NEW YORK (DTN) -- New York Mercantile Exchange oil futures settled higher Monday afternoon, rallying as the Organization of Petroleum Exporting Countries gathered in Algiers for the International Energy Forum and ahead of informal discussions on Wednesday, Sept. 28, to discuss market conditions that many in the market hope would lead to an agreement that reduces global oil production.
The prospect of a deal on production levels increased after Saudi Arabia and Iran showed flexibility in their positions. Russia also said it would join in such an agreement.
"They are moving closer to a deal, but whether it gets done remains to be seen," said Phil Flynn, a Chicago-based analyst with Price Futures. "The concessions being made suggest they will agree, which is what's driving oil prices higher."
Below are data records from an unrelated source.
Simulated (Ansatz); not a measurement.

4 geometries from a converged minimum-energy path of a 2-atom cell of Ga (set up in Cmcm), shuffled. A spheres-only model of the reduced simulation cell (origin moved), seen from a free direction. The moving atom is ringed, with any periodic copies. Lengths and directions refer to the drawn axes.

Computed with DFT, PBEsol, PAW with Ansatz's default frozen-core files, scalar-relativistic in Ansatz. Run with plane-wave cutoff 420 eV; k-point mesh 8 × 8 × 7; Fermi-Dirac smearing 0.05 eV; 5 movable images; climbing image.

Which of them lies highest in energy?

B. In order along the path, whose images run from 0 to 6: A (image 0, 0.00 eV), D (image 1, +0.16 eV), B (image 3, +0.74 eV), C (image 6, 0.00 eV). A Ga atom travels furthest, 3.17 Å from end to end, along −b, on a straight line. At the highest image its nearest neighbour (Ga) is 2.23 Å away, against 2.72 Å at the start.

NYMEX November West Texas Intermediate crude futures settled $1.45 higher at $45.93 per barrel (bbl) while November Brent futures on the IntercontinentalExchange jumped $1.46 to $47.35 bbl after inside trade. NYMEX October ULSD futures rallied 4.17 cents to a $1.4490 gallon settlement, while NYMEX October RBOB futures climbed 2.55 cents to a $1.4024 gallon settlement, off a four-day high of $1.4205.
NYMEX product futures were also supported by a refinery glitch in Texas, said Flynn.
Saudi Arabia last week said it would reduce its crude production, which reached a record high of 10.63 million barrels per day (bpd) in August, to January levels if Iran agrees to freeze production. Saudi Arabia reported output in January at 10.23 million bpd.
Today, Tehran reportedly counteroffered, saying it would agree to limit its output to below its pre-sanction's level, with Iranian crude production at 4.1 million bpd ahead of Western sanctions on its oil exports that took effect in 2012. Iran won relief from sanctions in January, and stated its goal to raise production to 4.0 million bpd this year. Iran reported crude production of 3.63 million bpd in August.
The counteroffer suggests a 400,000 bpd reduction in crude production from Tehran's early year goal, and that the compromise would freeze Iran's output at its current level, said Flynn.
Analysts remain cautious, however.
"We believe any agreement in Algiers, or in the coming weeks, will depend on prices and will have little physical supply effect," said Barclays Capital. "Thus, we recommend paying less attention to Algiers and more attention to a naturally tightening oil market balance that precludes the group from having to make any difficult decisions."